The Santiago theory of cognition, in particular, identifies cognition (the process of knowing) with the very process of life. The self-organizing activity of living systems at all levels of life is mental or cognitive activity. Thus, life and cognition are inseparably connected. Cognition is embedded in matter at all levels of life. Moreover, the theory asserts that cognition is not a representation of an independently existing world but rather a bringing forth or enacting of a world through the process of living.

Jeremy Lent applies this insight to history, recognizing the power of the human mind to construct its own reality and arguing that the cognitive frames through which different cultures perceive reality have had a profound effect on their historical direction. Engaging the reader in an archaeology of the mind, he shows how, in different epochs of history, dominant cognitive frames can be defined in terms of certain fundamental patterns of meaning: everything is connected, the hierarchy of the gods, split cosmos, split human, the harmonious web of life, nature as machine, and so on.

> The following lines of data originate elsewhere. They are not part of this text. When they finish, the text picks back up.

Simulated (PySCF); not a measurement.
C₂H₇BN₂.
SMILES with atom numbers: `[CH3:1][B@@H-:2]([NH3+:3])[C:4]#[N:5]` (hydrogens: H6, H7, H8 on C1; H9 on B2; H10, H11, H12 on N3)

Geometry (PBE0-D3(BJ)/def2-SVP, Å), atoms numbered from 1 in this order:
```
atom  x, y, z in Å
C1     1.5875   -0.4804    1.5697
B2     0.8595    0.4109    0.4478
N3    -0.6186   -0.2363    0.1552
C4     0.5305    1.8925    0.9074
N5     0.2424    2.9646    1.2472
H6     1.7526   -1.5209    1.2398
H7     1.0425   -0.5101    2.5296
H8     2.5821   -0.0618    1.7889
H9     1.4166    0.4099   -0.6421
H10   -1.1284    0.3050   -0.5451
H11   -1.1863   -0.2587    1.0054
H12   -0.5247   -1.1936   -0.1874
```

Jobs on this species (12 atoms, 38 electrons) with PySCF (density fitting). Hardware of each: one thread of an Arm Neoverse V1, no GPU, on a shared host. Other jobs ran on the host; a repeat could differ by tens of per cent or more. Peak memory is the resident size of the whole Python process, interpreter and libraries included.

From this cognitive perspective, Lent proposes new answers to some age-old questions of human history: Is it our true nature to be selfish and competitive, or empathic and community-minded? How did the rise of agriculture set the stage for our current ecological crisis? Why did the Scientific Revolution take place in Europe and not in Chinese or Islamic civilization? What are the root causes of our modern global culture of rampant consumerism, and is there a way we can change that culture?